Postby Guest » May 18th, 2007, 2:33 am

Much has been said about Magic Makers and their ethics. In the Ackerman EACT thread, a link to a Wesley James post on The Magic Cafe is provided, and it is again provided here for ease of reference (scroll to the post with a red background).

The vast, vast majority of GF members would run circles around me when it comes to knowledge of the technical aspects of magic and the art of performing magic. So the questions that follow are not intended to suggest that I have the answers. I don't. But I found one of Mr. James' comments interesting, and it hit home for me as potentially a very legitimate observation.

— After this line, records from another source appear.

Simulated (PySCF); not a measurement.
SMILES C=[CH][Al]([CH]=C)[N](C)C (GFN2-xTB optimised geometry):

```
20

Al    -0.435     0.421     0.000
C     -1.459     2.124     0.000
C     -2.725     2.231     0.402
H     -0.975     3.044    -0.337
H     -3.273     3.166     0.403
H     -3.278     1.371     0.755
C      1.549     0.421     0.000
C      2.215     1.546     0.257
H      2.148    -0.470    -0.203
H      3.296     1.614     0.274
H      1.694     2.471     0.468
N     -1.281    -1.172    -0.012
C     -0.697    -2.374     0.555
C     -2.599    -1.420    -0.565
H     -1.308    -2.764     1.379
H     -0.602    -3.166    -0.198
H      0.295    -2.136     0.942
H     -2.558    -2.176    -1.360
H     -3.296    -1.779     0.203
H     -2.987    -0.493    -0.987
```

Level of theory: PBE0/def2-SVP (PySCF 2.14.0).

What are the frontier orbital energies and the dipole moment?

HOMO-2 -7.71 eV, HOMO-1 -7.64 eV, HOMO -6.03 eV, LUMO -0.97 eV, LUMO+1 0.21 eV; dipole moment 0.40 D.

Here is Wesley James' comment from the aforementioned Cafe thread:

Bottom line, those who wish to take punitive attitudes toward Magic Makers should consider the moving target that is the ethical line where marketed items fall in the magic field. I'm still trying to find a bright line in that area and I know of no one who has yet defined one.... . [emphasis added]
So here are the questions:
does such a bright line test exist that is susceptible to general consensus?
if not, does anyone care to try and formulate one?
if one cannot be so articulated here, can a majority of magi agree that the ethical concerns that have dogged Magic Makers (and no doubt, throughout our history, other people and companies) are very fact specific and not really capable of being subjected to a bright line test?

If this issue has been addressed before, my apologies. If not, perhaps a discussion can follow which addresses the questions without devolving into a series of posts damning MM or similar wrongdoers.

Here are my limited observations on Mr. James' comments: I'm not comfortable with viewing any sort of ethical line as a moving target. For me, such a view strips the very ethic-ness of the issue at hand out of the equation: the ethic-ness of an issue should not be a moving target. If he will forgive me for putting words in his mouth, I tend to think that Mr. James was really saying that there are grey areas in matters of ethics, and these grey areas are generated when one tries to apply a universal, bright-line test to all ethical issues. In other words, what constitutes ethical behavior is often or nearly always a very fact-specific matter. An example: we would all agree that its wrong to kill another human being, but of course most of us would modify our opinion if we were asked if its wrong to kill when its necessary for self-defense. So the facts behind each value judgment are crucial.